All year long, the majority of my in-class time is spent doing quantitative demonstrations, in which the solution to an example problem is verified live in class via measurement.  Each demonstration seems to end the same way: I perform the measurement, we all see that the measurement matches the prediction within 10% or so... everyone exhales, and I say "Physics Works."

It's not a problem, per se, but by November or so the novelty of my approach has worn off.  Instead of bright shiny faces anticipating whether or not the experiment will match the prediction, I start to see resignation:  "Yeah, physics works, I know, we've done this a million times."  I've got to throw a changeup.

Once we've introduced the force and potential energy of a spring, I set up what looks like a routine quantitative demonstration.  I hang a mass from a spring, as shown in the diagram.  I determine the spring constant via the 5-second method that I discuss in this post.  This particular spring (the one on the left in the picture) has a spring constant of about 7 N/m.

Next, I hang 100 g of mass from the spring, and allow the spring to come to rest.  Using F=kx, I derive that the mass should stretch the spring by 14 cm; sure enough, a ruler placed alongside the spring shows 14 cm of stretch.  Physics works.

Now, I use the ruler to measure an additional 5 cm of stretch beyond the equilibrium position.  The question: After I release the mass from rest, what will its speed be when it passes through the equilibrium position again?

[Note to readers before you flame me about these next couple of paragraphs:  Keep reading.  Trust me.]

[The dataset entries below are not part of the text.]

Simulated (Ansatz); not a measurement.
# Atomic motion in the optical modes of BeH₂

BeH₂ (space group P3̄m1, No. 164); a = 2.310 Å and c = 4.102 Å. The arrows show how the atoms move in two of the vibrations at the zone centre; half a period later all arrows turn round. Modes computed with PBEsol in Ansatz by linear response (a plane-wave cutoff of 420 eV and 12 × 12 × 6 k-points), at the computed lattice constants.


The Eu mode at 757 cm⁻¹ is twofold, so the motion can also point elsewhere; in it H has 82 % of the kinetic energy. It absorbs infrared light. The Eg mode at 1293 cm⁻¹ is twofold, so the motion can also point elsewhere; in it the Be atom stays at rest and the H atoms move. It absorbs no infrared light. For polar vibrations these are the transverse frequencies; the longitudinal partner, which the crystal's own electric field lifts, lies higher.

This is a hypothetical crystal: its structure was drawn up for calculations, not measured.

I use the force on a spring equation, F=kx, to calculate the force on the mass to be (7 N/m)(0.05 m) = 0.35 N.  Then, Fnet = ma, so the acceleration of the mass is (0.35 N)/(0.10 kg) = 3.5 m/s2.

I take a brief interlude, if someone asks, to (correctly) explain that with a vertical spring, it's completely correct and most simple to treat it as if it were a horizontal spring, but with the x = 0 position at the place where the mass would hang at rest.  In other words, it is acceptable to consider that the spring force kx is the net force, as long as we define x = 0 at the resting position.

Now we have enough information to make a kinematics chart.  The mass starts from rest, its acceleration is 3.5 m/s2 and it will move a distance of 5 cm.  Using the kinematics equation v2 = vo2 + 2ax, the speed at the equilibrium position is 0.59 m/s, or 59 cm/s.

"How do we verify this prediction?" I ask the class.  They quickly and accurately tell me to place a motion detector below the mass, and to look at the velocity-time graph.  I do so, I read the v-t graph, and I see that it says about 40 cm/s.  Physics wor------  oops.  Physics DOESN'T work.

All year, I've conditioned the class to expect measurements accurate to 10 or 15%.  I'm not even getting within 30% this time... that's not a matter of "experimental error," especially when I try again and get the same result; or even more especially when I try it with the other spring, and I'm still off by more than 30%.  So, why didn't physics work?

Despite the desperate grasping at straws from some students, someone usually comes up with the right answer:  I used kinematics when acceleration was not constant.  The force of the spring was only 0.35 N immediately after release.  As the spring compressed, the spring force got smaller by F = kx.  So the acceleration got smaller.  So the mass didn't speed up as rapidly, and ended up going less than 59 cm/s.

How do we solve this problem correctly?  Using conservation of energy, of course.  Spring potential energy is converted to kinetic energy, 1/2 kx2 = 1/2 mv2.  Solving, I get v = 41 cm/s.  Now, physics works.

Side note:  Sure, occasionally a student will try to stop me from using kinematics with changing acceleration.  My response is a quick "shhh!!!," Dr. Evil Style, but with a smile.

GCJ